Self-proclaimed “wannabes,” The Dirty Heads do very little to differentiate themselves from other ska bands like Ill Scarlet. But maybe that’s alright. The most recognizable track is “Lay Me Down,” which was played quite frequently on Sonic. It doesn’t really sway far from that style.Its catchy tunes are parasites attacking the portion of the brain beaming with academia. I would not suggest playing this album while studying; the desire to change into a swimsuit, fill up the ol’ kiddie pool, and call some friends over for a living room beach party is strong (insert obvious drug reference here).
The feel-good tracks of Any Port in a Storm definitely set the mood of good times, free love and self indulgence, but doesn’t provide much variety. Oddly enough, the band acknowledges this in their song, “Believe.”
“I never wanted something so badly/I wanted to play guitar and sing just like Bradley,” Jared Watson chimes. Though their emulation of Sublime is apparent, The Dirty Heads also combine the laid back romantics of Jack Johnson in their lyrics — an odd combination, but proving their lack of individual style nonetheless.
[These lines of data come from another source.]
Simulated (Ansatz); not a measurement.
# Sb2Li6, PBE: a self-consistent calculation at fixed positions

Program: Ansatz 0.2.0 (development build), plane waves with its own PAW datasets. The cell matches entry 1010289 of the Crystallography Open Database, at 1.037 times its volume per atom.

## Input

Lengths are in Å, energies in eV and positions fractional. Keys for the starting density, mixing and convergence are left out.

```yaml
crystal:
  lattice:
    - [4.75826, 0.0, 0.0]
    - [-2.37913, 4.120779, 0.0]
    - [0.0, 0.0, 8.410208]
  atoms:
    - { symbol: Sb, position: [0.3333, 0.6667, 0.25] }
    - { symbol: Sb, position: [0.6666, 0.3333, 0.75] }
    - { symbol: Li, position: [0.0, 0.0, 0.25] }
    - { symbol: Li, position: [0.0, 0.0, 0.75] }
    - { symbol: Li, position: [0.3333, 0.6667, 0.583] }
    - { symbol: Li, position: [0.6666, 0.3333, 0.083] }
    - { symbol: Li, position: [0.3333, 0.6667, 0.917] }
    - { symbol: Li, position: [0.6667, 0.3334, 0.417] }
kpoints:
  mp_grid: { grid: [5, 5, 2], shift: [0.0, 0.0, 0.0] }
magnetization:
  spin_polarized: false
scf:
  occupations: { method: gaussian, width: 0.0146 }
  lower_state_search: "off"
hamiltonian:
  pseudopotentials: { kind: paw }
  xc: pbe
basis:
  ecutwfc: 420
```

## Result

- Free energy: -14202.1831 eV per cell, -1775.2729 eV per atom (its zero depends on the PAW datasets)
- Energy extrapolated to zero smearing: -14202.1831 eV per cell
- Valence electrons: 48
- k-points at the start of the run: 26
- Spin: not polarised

The album is enjoyable, but at a certain extent, a tad obnoxious. Especially when its Albertan fan base is getting ready to brave another winter. Any Port In a Storm is like that annoying friend that goes to Mexico in January and comes home with a nice tan and corn braids. (Murder suddenly seems justified.)
Jokes aside, the band is just out to have a good time. It’s up to the audience to decide if these playful hooligans deserve a listen.